You want to make it difficult to split an active cpuset, so as
to avoid the undesirable limiting of load balancing across such
partition boundaries.

I doubt we can find a way to do that. We'll have to let our
users make a botch of it.

--
I won't rest till it's the best ...
Programmer, Linux Scalability
Paul Jackson <[email protected]> 1.925.600.0401

2006-10-20 22:36:02

by Dinakar Guniguntala

[permalink] [raw]
Subject: Re: [RFC] cpuset: remove sched domain hooks from cpusets

On Fri, Oct 20, 2006 at 02:41:53PM -0700, Paul Jackson wrote:
>
> > 2. The main change is that we dont allow tasks to be added to a cpuset
> > if it has child cpusets that also have the sched_domain flag turned on
> > (Maybe return a EINVAL if the user tries to do that)
>
> This I would not like. It's ok to have tasks in cpusets that are
> cut by sched domain partitions (which is what I think you were getting
> at), just so long as one doesn't mind that they don't load balance
> across the partition boundaries.
>
> For example, we -always- have several tasks per-cpu in the top cpuset.
> These are the per-cpu kernel threads. They have zero interest in
> load balancing, because they are pinned on a cpu, for their life.

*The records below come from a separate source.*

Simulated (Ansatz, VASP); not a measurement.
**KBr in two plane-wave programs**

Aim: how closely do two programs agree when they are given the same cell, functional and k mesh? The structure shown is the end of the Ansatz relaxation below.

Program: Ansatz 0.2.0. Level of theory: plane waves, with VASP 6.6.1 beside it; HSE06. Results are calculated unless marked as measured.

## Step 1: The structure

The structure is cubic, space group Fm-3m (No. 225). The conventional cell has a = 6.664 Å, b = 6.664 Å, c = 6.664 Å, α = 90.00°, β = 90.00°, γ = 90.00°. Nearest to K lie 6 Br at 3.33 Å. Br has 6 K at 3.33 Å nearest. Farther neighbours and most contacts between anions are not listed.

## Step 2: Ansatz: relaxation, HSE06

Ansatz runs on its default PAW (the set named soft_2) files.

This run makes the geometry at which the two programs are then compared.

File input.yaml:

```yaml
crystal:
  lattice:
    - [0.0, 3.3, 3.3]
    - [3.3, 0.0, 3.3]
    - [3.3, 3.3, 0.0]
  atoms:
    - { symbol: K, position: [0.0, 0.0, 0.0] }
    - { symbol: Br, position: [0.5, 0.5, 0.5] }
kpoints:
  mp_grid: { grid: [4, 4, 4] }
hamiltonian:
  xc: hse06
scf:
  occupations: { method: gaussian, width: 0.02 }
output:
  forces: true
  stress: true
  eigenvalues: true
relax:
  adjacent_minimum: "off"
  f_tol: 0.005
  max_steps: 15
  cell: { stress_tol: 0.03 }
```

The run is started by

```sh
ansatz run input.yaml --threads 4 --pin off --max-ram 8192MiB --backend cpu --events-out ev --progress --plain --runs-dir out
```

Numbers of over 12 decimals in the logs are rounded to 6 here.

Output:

I cannot think of any reason why this change would affect per-cpu tasks.

>
> Or, for a slightly more interesting example, one might have a sleeping
> job (batch scheduler sent SIGPAUSE to all its threads) that is in a
> cpuset cut by the current sched domain partitioning. Since that job is
> not running, we don't care whether it gets good load balancing services
> or not.

ok here's when I think a system administrator would want to partition
sched domains. If there is an application that is very sensitive to
performance and latencies and would have very low tolerance for
interference from any other code running on the cpus, then the
admin would partition the sched domain and separate this application
from the rest of the system. (per-cpu threads obviously will
continue to run in the same domain as the app)

So in this example, clearly there is no sense in letting a batch job
run in the same sched domain as our application. Now lets say if our
performance and latency sensitive application only runs during the
day, then the admin can turn off the sched domain flag and tear down
the sched domain for the night. This will then enable the batch job
running in the parent cpuset to get a chance to run on all the cpus.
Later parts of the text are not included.